SCRUTINY COMMITTEE REVIEW:   “Security of Energy Supply”
Response to the Scrutiny Committee Review by the Chamber of Commerce
1.      INTRODUCTION:
The Guernsey Chamber of Commerce has requested of its members assistance to respond to the Scrutiny Committee’s request to evaluate the policies of the States of Guernsey for securing electricity supply for Guernsey.
The British Chamber of Commerce published a survey in November 2012, covering many of the same issues that the Scrutiny Committee is reviewing, namely, Certainty of Supply, Affordability of Supply and Security of Supply. Clearly, while the survey is specific to the UK, many of the responses of UK business will be resonant with locally based business in Guernsey.
Members felt insufficiently qualified from a purely technical perspective to respond specifically against the Scrutiny Committee’s Terms of Reference, but have a number of strategic issues which they wish to raise:
The Guernsey Chamber of Commerce would like to submit a response from a high level, dealing specifically with electricity supply:
·         The necessity for security of supply.
·         Alternative means for securing appropriate security of supply.
·         Costs of securing that security of supply.

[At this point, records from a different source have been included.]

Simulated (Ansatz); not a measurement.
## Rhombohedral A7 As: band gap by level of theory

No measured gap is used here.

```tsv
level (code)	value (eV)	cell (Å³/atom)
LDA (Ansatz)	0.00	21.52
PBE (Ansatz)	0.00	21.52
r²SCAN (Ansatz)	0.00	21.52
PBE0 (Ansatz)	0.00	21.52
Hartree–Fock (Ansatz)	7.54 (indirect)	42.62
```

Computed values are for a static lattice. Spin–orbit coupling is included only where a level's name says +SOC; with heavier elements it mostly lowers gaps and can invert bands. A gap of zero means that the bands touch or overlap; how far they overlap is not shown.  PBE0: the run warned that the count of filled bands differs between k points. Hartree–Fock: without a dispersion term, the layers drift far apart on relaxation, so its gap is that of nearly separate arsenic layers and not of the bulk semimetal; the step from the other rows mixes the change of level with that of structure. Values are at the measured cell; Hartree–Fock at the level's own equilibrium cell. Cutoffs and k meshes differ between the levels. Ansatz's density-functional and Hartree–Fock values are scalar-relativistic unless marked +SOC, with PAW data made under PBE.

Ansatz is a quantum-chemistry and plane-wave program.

·         Alternative policies to assist in energy conservation which may offset, to some degree, the risks associated with reliance on our existing and future sources of supply.
 
 
2.      PHILOSOPHY:
It is the Guernsey Chamber of Commerce (GCoC) view that no business can succeed unless it has access to a reliable energy supply at a reasonable price. It is a vital ingredient for every business.
Clearly there is a trade off between reliability of energy supply and the price a business will pay for that reliability. There is also huge potential to use electricity more efficiently and well as encourage independent on island generation.
 
3.      COMMENT:
In common with other small islands Guernsey has energy supply issues that are more pronounced than those for larger sovereign states, where energy sources are both more varied, and where there are much higher levels of redundancy to the supply systems – for example via the European Transmission Grid, using energy sources as diverse as nuclear, oil, gas, coal, hydro, photo voltaic, thermal, wind and tidal. Guernsey will have less flexibility than, say, the UK in both sourcing electricity and its electricity generation options.
 
4.      SUMMARY OF FINDINGS OF BRITISH CHAMBERS OF COMMERCE
Security of Supply:
                Response
·         Half of all businesses have been affected by interruption to their energy supply in the last three years, albeit 80% for a period of less than four hours
·         60% of businesses are concerned about the security of energy supply, with a strong bias towards larger businesses being more concerned than smaller businesses.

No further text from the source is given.